Posted Mar 27, 2013 8:54 UTC (Wed) by marcH (subscriber, #57642) [Link]

> I'm actually a bit surprised that they didn't layer it on top of UDP.

I guess this saves them re-implementing congestion control, which is insanely complicated http://lwn.net/Articles/128681/

Multipath TCP is not really "layered" in the usual sense since it needs one native TCP connection for every stream. It looks a bit like... a "plugin" :-)

Multipath TCP: an overview

Posted Mar 28, 2013 2:30 UTC (Thu) by martinfick (subscriber, #4455) [Link]
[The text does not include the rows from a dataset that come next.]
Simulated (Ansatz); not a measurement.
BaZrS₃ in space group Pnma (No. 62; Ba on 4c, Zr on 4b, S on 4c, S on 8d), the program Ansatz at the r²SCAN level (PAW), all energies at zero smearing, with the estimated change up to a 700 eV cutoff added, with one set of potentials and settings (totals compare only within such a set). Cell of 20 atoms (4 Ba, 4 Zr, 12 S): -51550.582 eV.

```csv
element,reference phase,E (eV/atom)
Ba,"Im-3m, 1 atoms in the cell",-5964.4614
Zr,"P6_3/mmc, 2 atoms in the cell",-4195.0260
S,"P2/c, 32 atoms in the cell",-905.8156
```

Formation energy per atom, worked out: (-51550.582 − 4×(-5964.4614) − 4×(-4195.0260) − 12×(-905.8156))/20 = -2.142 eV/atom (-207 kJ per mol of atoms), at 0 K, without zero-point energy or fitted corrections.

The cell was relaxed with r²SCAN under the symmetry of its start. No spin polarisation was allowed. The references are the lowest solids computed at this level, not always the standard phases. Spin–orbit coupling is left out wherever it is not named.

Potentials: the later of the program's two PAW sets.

But then it wouldn't just work where TCP already works. In other words middle boxes might let through TCP but not UDP, such paths could not use UDP for MPTCP. Of course, I suppose MPTCP could be extended to use any other transport including UDP at some point.

Multipath TCP: an overview

Posted Apr 1, 2013 21:57 UTC (Mon) by marcH (subscriber, #57642) [Link]

To be honest most "middle boxes" I've seen rejecting UDP were just... web proxies and thus not letting *anything* go through.

Of course any intermediate kind of network crippling is possible in theory.

Multipath TCP: an overview

Posted Apr 1, 2013 23:31 UTC (Mon) by martinfick (subscriber, #4455) [Link]

Are you sure? I suspect most firewalls, load-balancers, and other middle boxes which do port forwarding or filtering are filtering by protocol, so they will filter out UDP if only the TCP port is open/forwarded.